Hmmm baked beans. We Brits love them. On toast, with cheese, between our fishfingers and chips.  But how would these small, pale pulses in tomato sauce impact shares on Facebook for the second largest grocer in the UK?  Dom Burch, Head of Social Media at British supermarket, ASDA recently explained at The Drum Live event in London. The Drum is a marketing multichannel magazine based in the UK, and recently pulled together a full edition of the publication in the space of a single day, in front of an audience of more than 100 delegates.

 

Talk About What Interests Your Audience

Burch spoke about the importance of being relevant to the audience: “We are a grocer. We sell baked beans and we have to be true to who we are and what we do.” With the majority of ASDA customers in the demographic target mums aged 25-35 years old, Burch explained that to ask the social media audience to do something for you, you need to have “credit in the bank.” “We have to think about what is important to our customers and initiate conversations around these topics. Our mums are interested in buying groceries and they love chocolate, so we initiate questions such as ‘cheese on beans on toast – nom or wrong?’ As a result, we have encouraged our consumers to engage and as a result increased the shares on Facebook and Twitter.”

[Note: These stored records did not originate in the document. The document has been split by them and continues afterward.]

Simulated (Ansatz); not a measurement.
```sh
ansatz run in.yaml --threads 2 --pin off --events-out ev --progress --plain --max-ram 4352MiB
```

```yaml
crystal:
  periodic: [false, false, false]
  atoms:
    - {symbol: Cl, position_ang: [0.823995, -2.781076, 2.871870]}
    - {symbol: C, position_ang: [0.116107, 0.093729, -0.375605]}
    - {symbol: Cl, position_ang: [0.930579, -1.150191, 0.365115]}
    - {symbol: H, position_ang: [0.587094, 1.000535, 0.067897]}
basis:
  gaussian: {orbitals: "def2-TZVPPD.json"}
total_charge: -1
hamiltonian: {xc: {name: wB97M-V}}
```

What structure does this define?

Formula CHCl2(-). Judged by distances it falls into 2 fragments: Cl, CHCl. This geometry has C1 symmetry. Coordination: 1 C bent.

ASDA got more than 24,000 likes, 5,000 comments, and hundreds of shares from this one conversation, driving the engagement needed to get 15,000 shares on their nappy competition later.

 

Where is the ROI in Getting Shares on Facebook?

In social media marketing, when the Board is screaming for ROI, it can be hard to imagine why anyone would focus on getting shares on Facebook. You’d be right to question whether it’s a worthy business goal; it’s not! It’s a marketing tactic. Every marketing campaign should have a business goal, like to increase sales. A marketing goal might be to attract new customers and a marketing tactic might be to start a dialogue on Facebook to gain fans among a target group who could become new customers. You’d be forgiven for wondering whether initiating conversations about baked beans is the best use of a brand’s time on social until you saw it as part of a larger marketing strategy. Gaining shares on Facebook is but a marketing tactic, that can lead to the marketing goal of increasing fans who become customers, whose purchases deliver the business goal of increased sales delivering the ROI the Board wants. Get it?

Burch quickly justifies these types of social conversations. “We recently ran a competition on both TV and Facebook where the prize was to win a 12-month supply of nappies. Interestingly, zero people entered the competition from the TV campaign and 45,000 entered on Facebook. Out of this, we received 15,000 shares on Facebook from fans to those they knew would like to know about the competition – our key target audience.” Burch continues, “brands can’t pay for this level of endorsement, and you can’t achieve this unless you start the ball rolling with ten conversations about beans on toast.”

 

To Gain More Shares on Facebook, Go Mobile!

Earlier this year at the Social Media World Forum event in London, Burch made the sensational statement “websites are dead.” Last week, he explained his reasoning to the Drum audience; that mobile is fast becoming the consumer channel of choice. Indeed, as Facebook’s own publicly filed SEC documents reveal, one in six people access Facebook only from their smartphone. Burch argued that by focusing on a desktop strategy (like a website), companies would be left behind.

According to Burch, marketers should prioritse mobile first, then move towards the website, rather than the other way around. “Websites are simply a comfort blanket,” he argued, “I feel I am having the same conversation now about websites that I did about hard press advertising five years ago.”

So, how do brands manage to build a community of die-hard fans who will circulate all their offers and catapult shares on Facebook? According to Burch the answer is simple – get to know your audience and to stay true to what you do. If you combine those two elements, you’ll build credit in the bank and soon be the brand that got the beans (or an expression that rhymes with that).